Ban us for what? I'd like to know why he doesn't ban Randy, who does nothing but call my wife names.
I'll ban anyone I choose for any reason. Thanks for the suggestions.
but what i've found is that their beliefs are inconsistent.

Franklin, I find that to be true for both Liberals and Conservatives.
Here is the rub in this arguement. The concept in any fashion that a human being have individual rights of any kind does not come out of a vacuum. The intellectual environment that says that each citizen is surrounded by protections that make him/her special, protected and not only every bit as powerful as another but also the source of all government is sourced in the concept that God has endowed us with a cosmic uniqueness. That we first are spiritual beings and that specialness overflows into all of life. This is the primary authority that is credited from Runnymeade to the Constitution. Then and only then does the protections concerning a human being in the Constitution make any fundemental sense.

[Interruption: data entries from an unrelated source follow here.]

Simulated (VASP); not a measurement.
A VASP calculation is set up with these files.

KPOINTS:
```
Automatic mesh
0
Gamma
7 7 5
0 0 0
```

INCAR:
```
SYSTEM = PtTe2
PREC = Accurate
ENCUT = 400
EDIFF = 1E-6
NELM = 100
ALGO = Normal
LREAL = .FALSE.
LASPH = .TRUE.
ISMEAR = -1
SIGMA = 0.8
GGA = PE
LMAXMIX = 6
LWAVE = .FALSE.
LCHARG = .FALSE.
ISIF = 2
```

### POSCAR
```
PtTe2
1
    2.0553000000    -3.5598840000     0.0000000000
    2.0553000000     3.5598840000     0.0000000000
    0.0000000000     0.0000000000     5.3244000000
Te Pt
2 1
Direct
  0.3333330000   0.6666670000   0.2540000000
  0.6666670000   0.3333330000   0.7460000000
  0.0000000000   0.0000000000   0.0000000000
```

It is not an accident that civilizations where the individual has no status and the government rules only by group caviat have taken a good long while to move into modern government models. Democracy itself works only when the one person one vote mentality has respect because the individual and their God breathed uniqueness gives foundation to all of the functions of society. We must agree that some truths are self evident. And that there is some authority for that or the seeds of anarchy are sown. In the minds of many who liberated lands, slaves or fought the totalitarian views of Kings or Dictators was the thought that God's work was being done. And that is not an accident.
The intellectual environment that says that each citizen is surrounded by protections that make him/her special, protected and not only every bit as powerful as another but also the source of all government is sourced in the concept that God has endowed us with a cosmic uniqueness.

That's nonsense, and if you can't imagine a secular justification for the same concept, you're simply not trying hard enough. To start with I'd read up on John Rawls' "Original Position" (sometimes referred to as the "Veil of Ignorance."

The Constitution does not mention any spiritual powers nor any creator, contrary to Mark's assertion above.
I'm seriously sick of the whole "there is no morality without a god" argument. It's clearly false. Atheists are obviously capable of acting morally. It's pretty simple, really. Humans need to cooperate to successfully rear young, thus people that can follow the rules most of the time win. There are times when the benefit of breaking the rules outweighs the risk of getting caught, and so people sometimes break the rules. Most social animals operate by similar rules.
chet: the bottom of the Constitution reads, "Done in Convention by the Unanimous Consent of the States present the Seventeenth Day of September in the Year of our Lord one thousand seven hundred and Eighty seven and of the Independence of the United States of America..."

I wonder who that is...our Lord..hmmmm? Any guesses? Clearly your assertion is incorrect.

However, I will cede that this acknowledgement is indeed not to be taken as endorsement of any religion.
erica, no one says that there are not moral things performed by immoral people. But, if your standard for morality is defined by your perception, then murder is not wrong to those who perceive it not to be...unless, there is something external that defines morality.

If we are all animals, as you suggest, then the survival of the fittest reigns. If we have nothing more than instinct, then morality is nonsensical.

But the truth is that no one in the world is amoral; we were created with a sense of right and wrong. across oceans, mountains, ethnicities, and races, similar moral codes exist. this would strike me as odd unless there is a creator who instill this in us.